Notes on Emily Dickinson
Her Poems:
She had over 1000 brief lyrics
They are her "letter to the world"
They are records of life about her
They are records of tiny ecstasies
They are records of candid insights into her own states of consciousness
They are records on the timeless mysteries of love and death
Her Subject Matter:
God
Prayer
Salvation
Immortality
Damnation
Heaven
Hell
Nature
Love
Beauty
Fear / Anguish
Renunciation / Loss
Sickness / Starvation
Pain / Death
Her Themes:
A sense of loss.
The idea of Nature as both a threat and a source of joy and comfort.
The ecstasy and dangers of love.
The tension between faith and doubt.
A fascination with death. (Death is typically personified as a monarch, a lord, or a kindly but irresistible lover.)
Important Elements in Her Poetry:
Her diction (choice of words)
The balance of abstract (Latinate) and concrete (Anglo-Saxon) words
The use of paradox
The use of irony
The use of personification
The unusual metaphors
The unusual conceits
Her "moods" vary greatly -- melancholy to exuberance, grief to joy, leaden despair to spiritual intoxication.
Her Meters:
Common to Protestant Hymn Books
Hymn stanzas follow a common meter and form (e.g. four-line stanzas)
Hymn stanzas follow a traditional rhyme scheme (e.g. xaxa or aabccb)
Some say she "invented" a "free" form of England's most common poem, the hymn.
Her Rhymes:
About 40% of her rhymes are exact (true) rhymes -- sod/God, store/more (poem 49)
Near (slant, imperfect) rhyme with similar vowels -- run/come (poem 214), prose/doors (poem 657)
Consonantal rhyme -- tell/still (poem 165), peer/pare (poem 585)

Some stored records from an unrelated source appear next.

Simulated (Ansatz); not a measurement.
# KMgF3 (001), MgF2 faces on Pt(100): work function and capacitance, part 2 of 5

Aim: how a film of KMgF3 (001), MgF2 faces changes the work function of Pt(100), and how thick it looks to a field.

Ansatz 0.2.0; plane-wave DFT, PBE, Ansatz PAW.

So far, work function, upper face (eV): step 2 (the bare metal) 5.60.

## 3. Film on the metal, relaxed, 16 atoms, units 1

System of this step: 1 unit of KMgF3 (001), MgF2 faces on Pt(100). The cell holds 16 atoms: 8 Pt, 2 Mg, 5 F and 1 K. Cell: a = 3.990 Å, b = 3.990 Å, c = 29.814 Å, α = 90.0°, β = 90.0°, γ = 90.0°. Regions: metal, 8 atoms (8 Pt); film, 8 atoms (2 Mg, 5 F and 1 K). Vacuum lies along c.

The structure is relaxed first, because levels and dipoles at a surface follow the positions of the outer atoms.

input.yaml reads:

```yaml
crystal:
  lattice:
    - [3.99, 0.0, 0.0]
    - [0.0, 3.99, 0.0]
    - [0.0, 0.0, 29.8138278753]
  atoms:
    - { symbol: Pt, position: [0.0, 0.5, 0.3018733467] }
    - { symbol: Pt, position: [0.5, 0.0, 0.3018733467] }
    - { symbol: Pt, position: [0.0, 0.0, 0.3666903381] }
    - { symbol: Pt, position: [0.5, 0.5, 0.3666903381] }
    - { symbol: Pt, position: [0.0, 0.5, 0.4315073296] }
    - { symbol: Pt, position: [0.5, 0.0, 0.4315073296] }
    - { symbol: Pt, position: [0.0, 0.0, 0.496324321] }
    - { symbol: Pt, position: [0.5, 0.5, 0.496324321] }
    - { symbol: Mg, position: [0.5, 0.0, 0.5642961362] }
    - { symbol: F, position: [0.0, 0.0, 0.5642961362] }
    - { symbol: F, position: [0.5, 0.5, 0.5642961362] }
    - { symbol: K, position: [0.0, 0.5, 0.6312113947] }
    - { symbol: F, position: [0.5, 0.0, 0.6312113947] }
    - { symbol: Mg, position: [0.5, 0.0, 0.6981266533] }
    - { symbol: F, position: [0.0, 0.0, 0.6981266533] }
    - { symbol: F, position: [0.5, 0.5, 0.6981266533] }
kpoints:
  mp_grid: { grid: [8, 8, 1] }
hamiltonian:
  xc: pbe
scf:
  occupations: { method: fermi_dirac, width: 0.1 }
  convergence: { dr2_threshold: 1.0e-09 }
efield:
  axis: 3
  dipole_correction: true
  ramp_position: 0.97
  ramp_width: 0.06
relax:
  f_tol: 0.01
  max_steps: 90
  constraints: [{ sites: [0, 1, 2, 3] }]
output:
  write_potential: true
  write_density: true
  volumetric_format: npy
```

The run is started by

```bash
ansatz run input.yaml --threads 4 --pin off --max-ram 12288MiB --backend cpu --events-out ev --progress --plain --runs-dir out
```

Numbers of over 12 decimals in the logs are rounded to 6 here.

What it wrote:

Identical rhyme -- long/along (poem 324)
Visual rhyme -- one/stone (poem 303)
Suspended rhyme, having only similar final sounds -- house/place (poem 670), most/least (poem 670), away/civility (poem 712), chill/tulle (poem 712)
Her "Romanticism":
Her coyness
Her sentimentality
Some of her views of Nature -- harmonious relationships with Nature
Her tendency to look inwardly
Her tendency to look beyond the actual
Her "Violations" of Poetic Conventions (her realism):
Her rough, irregular rhythms
Her imperfect rhymes (off-rhyme, near-rhyme, slant-rhyme)
Faulty grammar
Faulty spelling
Faulty punctuation
Some readers of Dickinson's poetry have found it morbid and oppressive because of her emphasis on:
Fear and anguish
Renunciation and loss
Sickness and starvation
Pain and death
(Think about her use of such subjects to portray mankind's spiritual and emotional needs and to portray mankind's predicament in a world of anguish and mortality.)
Some Quotes:
"Her mind was charged with paradox, as though her vision, like the eyes of birds, was focused in opposite directions on the two worlds of material and immaterial values."
"Like Emerson, her preference for the intrinsic and the essential led her often to a gnomic concision of phrase." (Gnomic means "wise and pithy, full of aphorisms." An aphorism is a "short, pointed sentence expressing a wise or clever observation or a general truth.")
"[Her] artistry [was in the] modulation of simple meters."
"[She had a] delicate management of imperfect rhymes."
"[Her] images [were] kinesthetic" (meaning highly concentrated and intensely charged with feeling).
"The sense of limitation is her greatest spiritual strength."
Contrasting and Comparing Whitman and Dickinson:
Whitman |
Dickinson |
His Individualism was more Public. | Her Individualism was more Private. |
He had a sense of Expansiveness. | She had a sense of Limitation. |
In general, his approach to life was optimistic. | In general, her view of life was that it was difficult, painful, and filled with losses--or with gains that were temporary and costly. |
He was more Transcendental and found a delight in Nature. | She was more Calvinistic -- believing in "the inevitability of spiritual struggle" -- and had a sense of evil in Nature. However, there is also some Transcendentalism seen in her as well, a sense of delight in nature |
He rebelled against the poetic conventions of the times. | She also rebelled against the poetic conventions of the times. |
He saw physical, everyday things as symbols of spiritual things. | She also saw physical, everyday things as symbols of spiritual things. |
He was a forerunner of 20th-century poets. | She also was a forerunner of 20th-century poets. Her poetry of anguish and despair especially seems to anticipate the "confessional poetry" of poets like Sylvia Plath, Anne Sexton, and Robert Lowell. |
He almost always wrote "free verse." | She rarely wrote "free verse." However, some scholars admit her poetic practices shifted over her lifetime, that she departed from relatively strict adherence for formal poetic conventions. |
Some Questions:
1.) Which of the two poets seems to speak more to the 20th-21st centuries?
2.) Does she exhibit, like Whitman, a desire to create new poetic vocabularies, new modes of literary expression?